Trump’s exit from the Asian trade pact damaged America and boosted China
Trade and foreign policy analysts say the US withdrawal from the Asia-Pacific trade pact designed to promote US economic and strategic interests over those of China will be one of the worst decisions ever by an American president for the past 50 years. Now that China has asked to join the CPP, Donald Trump’s move looks even worse than it was in 2017.
Background: President George W. Bush proposed a trade deal with like-minded Asia-Pacific countries in 2008. [Trans-Pacific Partnership] and succeeded in reaching an agreement between the parties, President Barack Obama fatally delayed the request for a trade promotion authority from Congress in 2014 ” writing Matthew P. Goodman, senior vice president for economics at the Center for Strategic and International Studies. “And in one of his first catastrophic acts as president, Donald Trump withdrew the United States from the unratified TPP, without realizing that it was one of the most powerful tools he had to compete with his sworn enemy, China. “
The latest developments: On September 16, 2021, China applied to join what is now known as the Comprehensive Trans-Pacific Partnership (CPTTP). The group of countries in the trade pact currently includes Australia, Brunei, Canada, Chile, Japan, Malaysia, Mexico, New Zealand, Peru, Singapore and Vietnam. China’s notification has been sent to the New Zealand Minister of Commerce, the CPTPP’s designated member for these matters, Remarks Wendy Cutler, Vice President of the Asia Society Policy Institute.

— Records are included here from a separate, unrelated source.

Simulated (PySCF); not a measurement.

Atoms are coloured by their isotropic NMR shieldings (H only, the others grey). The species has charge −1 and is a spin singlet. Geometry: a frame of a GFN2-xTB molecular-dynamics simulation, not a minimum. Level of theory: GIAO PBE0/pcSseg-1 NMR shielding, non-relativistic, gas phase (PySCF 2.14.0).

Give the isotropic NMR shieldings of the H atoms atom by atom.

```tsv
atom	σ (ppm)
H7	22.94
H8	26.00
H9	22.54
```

The New Zealand Minister of Commerce is well aware of the stakes. “It was in February 2017 and President Trump’s first speech to a joint session of Congress,” according to Tim Groser, who served as New Zealand’s Minister of Commerce (2008-15) and Ambassador to the United States (2016-18). “As the President announced the United States’ withdrawal from the Trans-Pacific Partnership, I thought of a conversation I had had with a particularly astute Asian ambassador. He had suggested to me that if a book on the decline of American influence in Asia and the Indo-Pacific was written – and he hoped it never would – its first chapter would be an account of the withdrawal of states. United of the TPP. . “
Will China be accepted into the trade pact? : China has prepared for admission to the CPTPP, even if the criteria and its bad relations with some of its members make the entry of the country uncertain. “Despite concerns over its inward-looking ‘dual circulation’ strategy, China has spent the past few months breaking down barriers to trade and investment to facilitate negotiation of its entry into the Trans-Pacific Trade Pact. 11 members, “writes Henry Gao. , Associate Professor of Law at Singapore Management University and author of a National Foundation for American Policy analysis on a U.S. Strategy Proposal to Solve China’s Trade Problems at the World Trade Organization (WTO), and Weihuan Zhou, Research Director at the Herbert Smith Freehills CIBEL Center at the Faculty of Law and Justice, UNSW Sydney.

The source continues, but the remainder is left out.